The reform of the Afghan National Police is a good example of the role women can play in the establishment of the rule of law. Since 2003, the SDC has supported the recruitment of women by the Afghan law enforcement authorities. Experience has shown that the presence of policewomen helps reduce violence against women and contributes to a climate of peace and security.
933 policewomen recruited over a four-year period
Between 2010 and 2014, 933 women were recruited into the Afghan police force through a fund administered by the United Nations Development Programme (UNDP) with support from the SDC. By the end of 2014, the total number of policewomen was 2,229, still fewer than 2% of the total number of police officers nationally. But the way forward has been set.
In order to facilitate the professional integration of female police officers with their male colleagues, programmes to raise awareness of gender equality have been organised within the Afghan police force. The ministry of the interior has set up its own gender equality unit and new laws aimed at protecting female police officers from the violence they are sometimes subjected to by their male colleagues have been adopted.
Improving the image of the police
The recruitment of more policewomen is one of a number of measures of a major programme to reform the Afghan police force which was launched in 2002. Supported by various donors and implemented by the Afghan national authorities, these reforms aim to fight corruption and impunity in the law enforcement authorities and thereby improve the public image of the police.

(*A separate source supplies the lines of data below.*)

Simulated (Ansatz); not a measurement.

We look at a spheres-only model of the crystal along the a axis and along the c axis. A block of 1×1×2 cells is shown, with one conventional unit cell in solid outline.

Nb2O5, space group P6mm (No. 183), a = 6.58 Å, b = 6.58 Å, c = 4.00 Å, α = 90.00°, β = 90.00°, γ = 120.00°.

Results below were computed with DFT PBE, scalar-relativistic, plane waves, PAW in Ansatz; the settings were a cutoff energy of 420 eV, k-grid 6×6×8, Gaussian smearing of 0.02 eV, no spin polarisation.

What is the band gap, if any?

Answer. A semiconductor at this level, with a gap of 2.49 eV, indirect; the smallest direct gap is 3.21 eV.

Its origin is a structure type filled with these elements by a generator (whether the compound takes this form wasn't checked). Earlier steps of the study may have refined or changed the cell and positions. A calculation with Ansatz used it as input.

The nationwide introduction of an electronic payroll system for the police has made the flow of funds more transparent. Public awareness campaigns on the role of the police and mechanisms to make it easier to file reports to the police have been developed. This has strengthened the professionalism and integrity of the police.
Gender-mainstreamed police stations
The gradual transformation of the police force is also making it less remote in the eyes of ordinary citizens. Aside from giving the police force a new face, the recruitment of female police officers has enabled it to deploy female officers in local police stations.
To date, 165 family response units have been set up in police stations throughout the country. Afghan women thus have official points of contact to report domestic violence to the police, where they can also find shelter and protection if they need it. The situation is completely different from the days when police stations were exclusively run by men, which often discouraged women who had been victims of violence from reporting the abuse.
It goes without saying that even when an incident is reported, it will not necessarily result in a conviction. But there is every reason to believe that over time impunity for acts of violence will decrease and along with it violence against women in general. Increasing the share of women in the Afghan police forces thus meets the broader objective of strengthening the country's social cohesion by placing a high priority on gender equality and focusing on the contribution men and women can make together to the efforts to consolidate peace in Afghanistan.